These days, the thing that is consuming my life beyond measure is graduate school. I’ll be heading out to Chapman University at the end of the summer to begin working on my masters degree in film studies. If only it were as simple as showing up and studying. I’ve got to find an apartment, find a job, and mostly move my entire existence out of Saint Louis, Missouri and into Orange, California. It’s a hectic process, one you’ll probably be hearing a lot about in the next few weeks.
In tearing through my life here and this small house I’ve called home, I have managed to dredge up so many memories, particularly ones from high school. I’ve been thinking back to those teachers that really changed my life and helped me get to where I am now. Honestly, there were several. I was very lucky to go to Webster Groves High School. In 1999, Time Magazine put WGHS on its cover, the centerfold story describing a week at the high school. The article pegged us as the quintessential middle American high school, but if you ask any of the teachers who were there for the journalist’s interviews, the piece isn’t entirely true to the WGHS experience. My time there was served from 2004-2008, but I knew many of the teachers featured in the magazine.
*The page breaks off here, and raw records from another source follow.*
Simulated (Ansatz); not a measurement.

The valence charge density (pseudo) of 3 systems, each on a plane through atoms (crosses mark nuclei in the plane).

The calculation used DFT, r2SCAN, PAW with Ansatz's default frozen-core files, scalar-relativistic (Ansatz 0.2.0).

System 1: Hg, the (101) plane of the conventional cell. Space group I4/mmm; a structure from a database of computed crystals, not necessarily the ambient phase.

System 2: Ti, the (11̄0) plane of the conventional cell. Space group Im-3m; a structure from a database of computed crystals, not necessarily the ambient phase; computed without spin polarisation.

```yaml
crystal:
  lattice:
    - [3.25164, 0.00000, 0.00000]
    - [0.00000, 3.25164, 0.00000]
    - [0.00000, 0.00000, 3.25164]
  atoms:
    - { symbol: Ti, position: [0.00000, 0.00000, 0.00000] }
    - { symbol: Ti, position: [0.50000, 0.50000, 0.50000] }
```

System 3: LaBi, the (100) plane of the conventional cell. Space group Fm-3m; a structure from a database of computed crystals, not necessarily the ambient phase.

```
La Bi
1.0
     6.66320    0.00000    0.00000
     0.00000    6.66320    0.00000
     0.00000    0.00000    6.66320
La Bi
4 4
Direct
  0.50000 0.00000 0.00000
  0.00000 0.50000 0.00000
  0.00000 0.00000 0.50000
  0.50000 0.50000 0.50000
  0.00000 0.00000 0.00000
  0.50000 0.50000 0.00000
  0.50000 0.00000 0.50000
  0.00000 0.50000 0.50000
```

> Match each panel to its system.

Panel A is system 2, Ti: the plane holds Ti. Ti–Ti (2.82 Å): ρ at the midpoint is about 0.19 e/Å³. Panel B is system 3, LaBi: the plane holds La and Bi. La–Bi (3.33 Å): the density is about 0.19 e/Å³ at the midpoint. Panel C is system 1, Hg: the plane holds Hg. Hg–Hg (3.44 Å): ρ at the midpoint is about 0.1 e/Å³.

I could not be more grateful to have gone to Webster Groves as a high school student. Was it perfect? God, no! High school in and of itself is a rare form of hell, a gauntlet which all teens must pass. But what makes me glad to be a Statesman (yep, that was our mascot. Top hat and a cane. Fear us.) is the opportunities I had as a student. WGHS is home to some classes that wouldn’t make the cut at most high schools. Forensic science, personal finance, psychology, Latin, creative writing, and film appreciation were all things I took in high school.
Today, it’s the last two on that list that concern me. Creative writing and film appreciation have become driving forces in my life since high school. Both were taught by one man, Mr. Leftridge. He was one of my favorite teachers. Leftridge was young, delightfully loud, with a born announcer’s voice, and blessedly quirky. He once told me there are three reasons people become teachers: June, July, and August. I can honestly say that this nutter of a man changed my life in a major way.
Poetry had been something I loved writing since about sixth grade (another fantastic teacher there, Mr. Waters), but I guess I didn’t see much of a future in being a poet at the time. Leftridge’s creative writing class drastically changed all that. Not only did he get me to value my abilities as a writer and think of myself as a poet, but he forced me to try other styles. In that class we wrote it all, we were even required to submit a weekly blog of 500 words or more. I lay this impulse to blog even now at Leftridge’s door. He also introduced me to the idea of writing a one-act play. My piece “Advising the Afterlife” about a demon and an angel fighting over a soul to fulfill their quotas has been performed twice since 2008; I started that one-act after taking his creative writing class. Me being a creative writing major in college is due in large part to Leftridge’s influence.
But it’s his film appreciation course that really did me in. Mr. Leftridge told everyone straight up that this would not be an easy A just because it involved film. Challenge accepted. And he threw down. There were weekly quizzes about the material covered, minutiae level stuff that you could not get if you didn’t study, and two big movie reviews. But I was in heaven. We started with clips of early films: Fritz Lang’s Metropolis (1927), Alan Crosland’s The Jazz Singer (1927), and D.W. Griffith’s The Birth of a Nation (1915). We also covered all the major genres, and worked our way up from the classics to modern day. That class was absolutely phenomenal. I got introduced to some of my favorite movies like Casablanca and Singing In the Rain. It was really the first time I thought about film and its relevance–movies as more than just a blockbuster experience. Yet, it wasn’t until college that I actually believed I could build my life around my two biggest passions, writing and film. Now, I’m going to be working towards a degree in film studies. Sometimes that still blows my mind.
I’ve had so many awe inspiring teachers and professors along the way, and will likely know more as I continue my education. But I give special credit to Mr. Leftridge for fostering my two loves in life and giving me the opportunity to experience them. If you couldn’t tell, I’m an immensely sentimental person. So as I sit here starting a new blog and headed towards a new life, I couldn’t help but think about what got me to this place. Too often we forget those teachers or professors that inspired us along the way. I sent Mr. Leftridge an email today thanking him for all that he has done. There were so many educators from WGHS in particular who helped me become me, that I don’t think it will be my last email or letter of thanks.